André Magaña
Pinopuenteros
January 24 – March 2, 2019
HOLDING Contemporary presents Pinopuenteros, in which Magaña draws on his study of representative sculpture of Western Mexico. He continues a tradition of sculpture that documents daily life, social structure, and worldview, introducing signals of the contemporary to demonstrate the resilience of Mexican identity and Mexican people.
The five hand-rendered sculptures in Pinopuenteros are fabricated with the aid of consumer 3D printers. Three plump figures are suspended in a backbend, bisected by 5-gallon water containers. They appear to simultaneously surrender and charge forward under the weight of the vessels. Each figure takes on the head of a different animal: a man, a duck, and a dog; all are common motifs in pre-Columbian funerary vessels found around the modern-day state of Colima. A model of a municipal Rotoplas brand commercial water container is cut into two halves. A repeated pattern of varied styles of conchas, commonly enjoyed Mexican sweet breads, adorn the inside.
These works are contemporary altars and totems that dethrone the infrastructure aesthetics of colonialism in everyday Mexican society. They imagine a possible future or parallel timeline in which the detritus of Western capitalism is re-consumed as material for the construction of sculpture of the spirit and of the people.
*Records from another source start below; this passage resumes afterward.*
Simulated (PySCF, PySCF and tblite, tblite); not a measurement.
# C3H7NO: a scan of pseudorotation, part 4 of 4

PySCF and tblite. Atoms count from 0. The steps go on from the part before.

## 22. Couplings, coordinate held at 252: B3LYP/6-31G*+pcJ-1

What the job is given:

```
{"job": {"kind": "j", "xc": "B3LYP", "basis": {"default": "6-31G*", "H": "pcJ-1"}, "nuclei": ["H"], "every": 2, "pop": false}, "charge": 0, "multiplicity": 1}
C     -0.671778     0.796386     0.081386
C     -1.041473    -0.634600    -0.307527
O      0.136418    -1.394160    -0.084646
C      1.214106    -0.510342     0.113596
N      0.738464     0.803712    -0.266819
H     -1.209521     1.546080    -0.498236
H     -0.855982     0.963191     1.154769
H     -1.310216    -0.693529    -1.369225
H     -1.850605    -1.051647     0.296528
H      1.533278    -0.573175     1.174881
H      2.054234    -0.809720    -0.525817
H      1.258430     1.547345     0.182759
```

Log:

André Magaña (b. 1992) is a Mexican-American artist based in Brooklyn, NY. His work is focused on the ways in which white supremacy is promoted, specifically scrutinizing the systematic destruction of indigenous history and the erection of biased infrastructure. Magaña’s work has been exhibited nationally and internationally. Recent solo and two-person exhibitions include American Medium (New York City, NY: 2018); 77 Mullberry (New York City, NY: 2018); 100% Gallery (San Francisco, CA: 2018); JACE (Los Angeles, CA: 2017); Wreath (Atlanta, GA: 2017); and Amor Tlalpan (Mexico City, MX: 2017). Recent group exhibitions at Wesleyan University (Middletown, CT), Alyssa Davis (New York), Freight Gallery (San Antonio).